Onstage, the Afghan Whigs doesn't stray far from the tightly knit, sharply delivered approach found on its records.
Onstage, the Afghan Whigs doesn’t stray far from the tightly knit, sharply delivered approach found on its records.
What makes the Cincinnati four-piece a strong live attraction, though, is the boiling intensity found between the lines, where singer Greg Dulli often hides extreme pain, loneliness and frustration.
One of the most anticipated debuts from the major label Class of ’93 was the band’s “Gentlemen,” its first for Elektra following two fine sets for Sub Pop.
The band’s cozy blend of soulful, almost-grunge-meets-middle-America roots rock has started showing up on playlists of a growing number of commercial radio and video outlets, including MTV, which is giving clip “Debonair,” a song about physical abuse and domestic violence, regular airings.
In “What Jail Is Like,” one of the 75-minute show’s more striking songs, singer Dulli uses imprisonment as an appropriate metaphor for the feeling of entrapment in an unhealthy relationship: “I’ll warn you, if cornered, I’ll scratch my way out of the pen.”
Dulli’s demeanor remains calm, even while he delivers words of desperation.
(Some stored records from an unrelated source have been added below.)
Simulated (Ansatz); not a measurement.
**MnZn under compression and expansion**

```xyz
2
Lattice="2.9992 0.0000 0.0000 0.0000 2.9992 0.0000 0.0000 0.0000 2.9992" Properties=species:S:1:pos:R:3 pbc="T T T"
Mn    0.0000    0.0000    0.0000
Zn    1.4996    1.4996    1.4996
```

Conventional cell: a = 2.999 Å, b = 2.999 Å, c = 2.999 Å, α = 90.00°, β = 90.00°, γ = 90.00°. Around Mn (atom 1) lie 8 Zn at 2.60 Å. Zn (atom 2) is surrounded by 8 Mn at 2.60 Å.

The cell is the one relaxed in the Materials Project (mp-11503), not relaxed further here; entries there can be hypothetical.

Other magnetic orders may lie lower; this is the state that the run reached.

Elsewhere, “I’m Her Slave,” with its contrasting funk rhythms and punk drive, the catchy “Debonair” and the painful rage of “Fountain and Fairfax” were show’s highlights. Older material, such as “Retarded” and “You, My Flower,” also scored well with the over-capacity crowd.
Like Pearl Jam’s Eddie Vedder, Dulli uses disarming lyrics anda disturbing sense of emotional control to dominate the attention of his audience. As the band develops its own sound, a feat nearly accomplished on “Gentlemen,” expect the Whigs to move out of the club circuit and into a much bigger spotlight.